Long Island Construction Employment Falls 7 Percent, 5,600 Jobs Lost
Long Island lost about 5,600 construction jobs from November 2024 to November 2025, a 7 percent drop that weakens local trades and could slow home and infrastructure projects.

Construction employers across Nassau and Suffolk counties shed roughly 5,600 jobs between November 2024 and November 2025, reducing payrolls from 82,100 to 76,500 and marking a 7 percent decline that touches both residential builders and public works contractors. Data from the Associated General Contractors of America show Long Island’s loss was the fifth-largest decline among 360 metropolitan areas tracked and continued a nine-month run of job losses.
The decline matters here because construction work underpins local small businesses, from subcontractors and suppliers to the tradespeople who do home renovations across the Island. Fewer construction jobs typically translate into lower income for electricians, carpenters, plumbers, and laborers, and can slow activity at building supply stores and engineering firms that depend on steady project pipelines.
Ken Simonson, the association’s chief economist, summarized the dynamic plainly: "construction hiring has slowed as owners put projects on hold." That pullback from project owners appears to have outweighed the optimism captured elsewhere in the industry. The AGC’s 2026 Construction Hiring and Business Outlook Survey found that 63 percent of contractors nationwide expect to expand headcount in 2026, signaling that many firms plan to hire if work returns.

Local effects are likely to show up unevenly. Residential builders facing weaker demand or higher financing costs may delay starts on new homes and subdivisions, while municipal and state projects can stall if federal infrastructure funding or policy decisions are postponed. Those delays affect contracts for road work, utility upgrades, and school construction that sustain steady employment for many Long Island contractors.
The contrast between short-term job losses and contractor optimism points to a hinge for the market: if owners resume projects or if public infrastructure spending accelerates, hiring could rebound. Conversely, prolonged uncertainty in federal policy or delayed funding would deepen pressures on local firms already feeling the pinch of reduced activity.

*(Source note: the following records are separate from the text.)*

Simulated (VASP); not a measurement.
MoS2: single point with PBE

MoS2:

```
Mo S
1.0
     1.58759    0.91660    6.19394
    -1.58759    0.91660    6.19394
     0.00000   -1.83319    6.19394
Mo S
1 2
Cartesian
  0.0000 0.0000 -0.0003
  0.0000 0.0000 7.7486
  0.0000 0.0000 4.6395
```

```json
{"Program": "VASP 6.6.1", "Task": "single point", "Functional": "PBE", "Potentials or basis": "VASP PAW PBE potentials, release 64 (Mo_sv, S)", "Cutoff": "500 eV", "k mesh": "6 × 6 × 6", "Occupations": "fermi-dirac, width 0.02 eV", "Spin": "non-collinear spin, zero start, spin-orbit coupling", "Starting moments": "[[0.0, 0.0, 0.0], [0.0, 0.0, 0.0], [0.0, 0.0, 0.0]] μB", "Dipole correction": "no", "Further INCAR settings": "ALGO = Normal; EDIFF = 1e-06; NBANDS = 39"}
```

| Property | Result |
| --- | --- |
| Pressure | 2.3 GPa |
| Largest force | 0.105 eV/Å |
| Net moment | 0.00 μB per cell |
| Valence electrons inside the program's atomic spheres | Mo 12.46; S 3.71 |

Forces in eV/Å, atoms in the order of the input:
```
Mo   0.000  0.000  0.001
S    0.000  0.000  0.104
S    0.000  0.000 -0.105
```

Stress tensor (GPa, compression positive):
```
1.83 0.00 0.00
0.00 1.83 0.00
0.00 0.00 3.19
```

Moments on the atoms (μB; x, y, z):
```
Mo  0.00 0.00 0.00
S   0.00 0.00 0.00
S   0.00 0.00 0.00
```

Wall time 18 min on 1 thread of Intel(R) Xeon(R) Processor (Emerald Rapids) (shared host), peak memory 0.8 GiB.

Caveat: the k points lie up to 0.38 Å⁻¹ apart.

For Suffolk County residents, the immediate consequence will be fewer job openings in construction trades and potential slowdowns in local building projects. Watch for shifts in municipal contract awards, activity at planning boards, and hiring notices from local contractors in the coming months. If infrastructure dollars and private starts pick up, the region’s construction workforce could recover; if not, the losses recorded through November 2025 may be the start of a longer adjustment for Long Island’s building economy.